HOW TO HANDLE YOUR BOSS’S CONDESCENSION (ARTICLE)

How to handle your boss's condescension

How To Handle Your Boss’s Condescension

IN ALL LIKELIHOOD, IT REALLY ISN’T PERSONAL.
BY ANETT GRANT

Maybe your boss is fond of saying things over and over again—as if you didn’t hear the first time. Maybe she tends to overexplain the obvious—as if you couldn’t possibly understand. Or maybe he throws in a snide remark or two whenever he’s having a bad day. Your boss might have an extensive menu of ways to condescend to you, which range from mildly annoying to totally infuriating.

Here’s the thing, though: Unless you’re weirdly lucky, you’ll have to deal with a boss who condescends to you—at least once in a while—at some point in your career. So it’s worth knowing how to respond to it. Here are a few helpful guidelines.

Don’t Just Sit There And Take It

Your first reaction might be to just accept what’s coming and wait for it to pass. Defending yourself is only going to make it worse, right? Wrong.

Staying silent will likely ratchet up the condescension level. You need to stand up for yourself.

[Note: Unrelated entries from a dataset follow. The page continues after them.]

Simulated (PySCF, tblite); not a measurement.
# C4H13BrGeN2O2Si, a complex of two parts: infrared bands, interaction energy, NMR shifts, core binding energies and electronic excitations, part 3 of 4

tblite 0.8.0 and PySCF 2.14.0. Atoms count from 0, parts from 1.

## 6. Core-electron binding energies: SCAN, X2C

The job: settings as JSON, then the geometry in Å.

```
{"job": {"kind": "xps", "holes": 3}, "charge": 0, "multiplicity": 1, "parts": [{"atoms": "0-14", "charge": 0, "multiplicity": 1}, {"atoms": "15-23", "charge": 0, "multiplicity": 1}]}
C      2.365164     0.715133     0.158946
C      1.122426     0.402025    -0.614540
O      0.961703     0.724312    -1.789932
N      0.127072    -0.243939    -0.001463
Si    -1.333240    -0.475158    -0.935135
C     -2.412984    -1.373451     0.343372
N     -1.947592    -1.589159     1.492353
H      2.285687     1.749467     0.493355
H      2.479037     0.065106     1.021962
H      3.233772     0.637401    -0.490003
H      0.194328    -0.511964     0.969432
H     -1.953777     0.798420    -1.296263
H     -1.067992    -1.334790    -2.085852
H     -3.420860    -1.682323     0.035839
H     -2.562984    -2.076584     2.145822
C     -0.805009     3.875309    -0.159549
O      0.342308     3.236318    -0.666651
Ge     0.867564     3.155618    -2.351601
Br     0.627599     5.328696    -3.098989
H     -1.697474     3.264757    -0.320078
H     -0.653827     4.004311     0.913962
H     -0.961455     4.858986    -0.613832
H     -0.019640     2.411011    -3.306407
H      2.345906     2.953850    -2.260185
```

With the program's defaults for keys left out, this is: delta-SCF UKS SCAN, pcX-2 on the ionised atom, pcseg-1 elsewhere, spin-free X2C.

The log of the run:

When your boss is being condescending, clamming up is the last thing you should do. If you don’t muster some sort of a response, you’ll come across as disengaged—like you don’t really care about what’s happening. In fact, staying silent will likely ratchet up the condescension level. You need to stand up for yourself, without being so confrontational that it blows up into an all-out argument with your boss.

And here’s where it gets tricky. While some degree of pushback is necessary, the way you push back depends on your company culture, your boss’s personality, and the relationship between the two of you. If their patronizing attitude only turns up when there’s a difference of opinion, that’s something you can work with. There are effective ways to express different views—and say “no” if you need to—no matter how condescending your boss gets. In some situations or companies, open (even heated) disagreement is actually encouraged. In other companies, you need to tread more carefully.

Either way, you still need to somehow let your boss know that their condescension isn’t productive—that it’s going to spark some form of respectful pushback they might not have planned on.

Remember: It’s Probably Not About You

When someone is condescending to you, it’s natural to take it personally. But in most cases, your boss’s behavior has more to do with them than it does with you. Maybe they’re under pressure from their own boss. Maybe they’re insecure about their position. Maybe they simply learned to communicate this way from their own managers and don’t realize how it comes across.

Understanding the root cause doesn’t excuse the behavior, but it can help you respond more strategically.

Understanding the root cause doesn’t excuse the behavior, but it can help you respond more strategically rather than emotionally. When you realize it’s not personal, you can address the pattern without getting defensive or letting it damage your confidence.

Choose Your Moment Carefully

Timing matters when you’re addressing condescension. If your boss is in the middle of a stressful project or dealing with their own crisis, that’s probably not the best moment to have a meta-conversation about communication styles.

Instead, wait for a calmer moment—ideally during a one-on-one meeting when you’re both in problem-solving mode rather than firefighting mode. Frame your feedback as wanting to work more effectively together, not as a complaint about their personality. The goal is to make it easier for them to hear you and adjust their approach.

Document Patterns If It Continues

If the condescension persists despite your efforts to address it directly, start keeping a record. Note specific instances, dates, and what was said. This isn’t about building a case against your boss—it’s about having concrete examples if you need to escalate the issue to HR or if the pattern becomes severe enough that it’s affecting your work performance.

Most importantly, remember that you deserve to be treated with respect at work. While occasional frustration is normal in any working relationship, consistent condescension is not something you should have to tolerate indefinitely.